IT has at least provided some light relief in what is surely – for many of us, at any rate – the grimmest party leadership race in living memory.

Following Rory Stewart’s admission that he smoked opium at a wedding in Iran 15 years ago (just to be polite, you know how it is) the fessing up came thick and fast from fellow Tory hopefuls, giving us, if nothing else, the chance to bring out old jokes about seeking high – geddit? – office and the Conservative party going to pot.

It turns out Andrea Leadsom, she of the “as a mother” mantra, smoked weed as a student, while Jeremy Hunt supped a cannabis-infused yoghurt drink while backpacking through India. We already knew Dominic Raab took cannabis at university, while Boris Johnson previously told a magazine he tried cannabis and cocaine as student at Oxford, describing the former as “jolly nice”.

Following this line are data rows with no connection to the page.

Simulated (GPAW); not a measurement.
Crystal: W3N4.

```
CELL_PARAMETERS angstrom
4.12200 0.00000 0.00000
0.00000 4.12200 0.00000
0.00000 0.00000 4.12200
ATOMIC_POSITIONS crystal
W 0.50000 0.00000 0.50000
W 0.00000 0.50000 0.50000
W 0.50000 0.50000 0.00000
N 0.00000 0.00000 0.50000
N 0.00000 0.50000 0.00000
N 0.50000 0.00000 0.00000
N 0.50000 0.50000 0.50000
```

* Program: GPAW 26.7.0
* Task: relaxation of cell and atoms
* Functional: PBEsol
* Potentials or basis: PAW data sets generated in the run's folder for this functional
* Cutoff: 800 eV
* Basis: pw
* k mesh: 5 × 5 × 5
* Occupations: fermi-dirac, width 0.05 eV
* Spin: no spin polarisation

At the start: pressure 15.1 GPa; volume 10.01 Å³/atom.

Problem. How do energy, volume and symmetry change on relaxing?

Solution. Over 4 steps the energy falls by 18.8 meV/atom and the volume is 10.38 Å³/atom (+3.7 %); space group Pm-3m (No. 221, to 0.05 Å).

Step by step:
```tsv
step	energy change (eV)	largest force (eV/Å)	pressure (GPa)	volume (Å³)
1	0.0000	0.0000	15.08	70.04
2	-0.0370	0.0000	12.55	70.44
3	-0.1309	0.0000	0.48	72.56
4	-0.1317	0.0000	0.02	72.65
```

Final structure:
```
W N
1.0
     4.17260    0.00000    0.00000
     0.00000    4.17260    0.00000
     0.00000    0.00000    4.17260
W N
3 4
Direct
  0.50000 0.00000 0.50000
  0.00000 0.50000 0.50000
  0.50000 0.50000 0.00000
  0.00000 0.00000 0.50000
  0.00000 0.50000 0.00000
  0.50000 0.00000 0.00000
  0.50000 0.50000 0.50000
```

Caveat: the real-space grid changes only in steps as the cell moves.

Michael Gove 'deeply regrets' taking cocaine

By far the most eye-catching confession came from Michael Gove, the former justice secretary, who admitted taking cocaine on multiple occasions while working as a newspaper journalist in his late 20s. The fact that an arrogant, self-important little man in possession of a massive ego, working in an industry full of overly-inflated male egos, took a class A drug known to turn you into even more of a conceited monster, will come as a surprise to no one under the age of 55 who has lived a relatively full life. But, and this is the important bit, it might still shock the elderly, socially conservative party members in the Shires likely to have the final say on who becomes leader.

So, just when you thought things couldn’t get any more bonkers, in theory it is possible that the next prime minister could be chosen on the basis of their past drugs use, rather than how extreme and damaging their Brexit policy is. I honestly don’t know which outcome is more ridiculous.

Going through the motions, as is the way, Mr Gove says he wishes he hadn’t taken the drug, that he didn’t imagine at the time he’d go into politics, bizarrely suggesting just as David Cameron did before him that it’s OK to take drugs as a private citizen, as long as you don’t want to hold public office.

This sort of small-scale hypocricy irks alright, but what really gets my goat is the blatantly hypocritical way all the drug-taking Tory hopefuls went along with the nonsensical, phony and damaging government policy that still talks of fighting a “war” on drugs, as if winning were even a possibility.

Michael Gove 'deeply regrets' taking cocaine

Are we honestly supposed to think that any of these candidates believe in this government’s ridiculously draconian and unworkable drugs policy?

The reality is that many people of all ages, from every walk of life, take all sorts of drugs recreationally. Some of them do so for many years and it has little effect on their lives or prospects. Others do find their lives impacted, in a host of different ways, of course. It might mean a conviction for possession that could stop a perfectly decent person being able to pursue a certain career, or travel without restriction (even Mr Gove could now find himself barred from entering the US). Not that the letter of the law is always followed, obviously; most police forces openly say they have neither the will nor the time to pursue or charge all those taking illegal drugs.

For others, though, especially those from more deprived backgrounds taking hard drugs, a lifetime of misery, torment and addiction can follow, while drug dealers rake in unimaginable profits, filling our prisons with wretched souls who had little option but to turn to crime. Lives and entire communities are ruined in this way. Meanwhile, the impact of drugs such as skunk, a highly potent form of cannabis that can induce psychosis, on the long-term mental health of young people is of growing concern.

It is blindingly obvious that our drugs laws, based on a 1961 UN Convention, are not fit for purpose and have failed society on every level. The status quo does not stop people taking or dealing drugs; it arbitrarily criminalises some people and not others; it criminalises addicts who need help; it fills prisons with desperate people who offend again and again.

Why do our politicians continue to pay lip service to this harmful, expensive approach while knowing it is wrong? Instead of sticking their heads in the sand, they should have the courage and pragmatism to make public health and protection, not law and order, the focus of drugs policy.

Indeed, such a sensible change, which would inevitably lead to the decriminalisation and state control of substances, thus taking away the criminal element of both supply and demand, would eventually – as has been shown in other countries – be beneficial in both societal and budgetary terms.

And who better than the new prime minister, whoever he or she may be, to advocate, or at least explore, a new and different approach? I hope whoever wins the Tory race – and more than half of the hopefuls have now admitted to being drug-takers – will set up a cross-party commission to this effect. After all, it’s not just politicians who are hypocrites.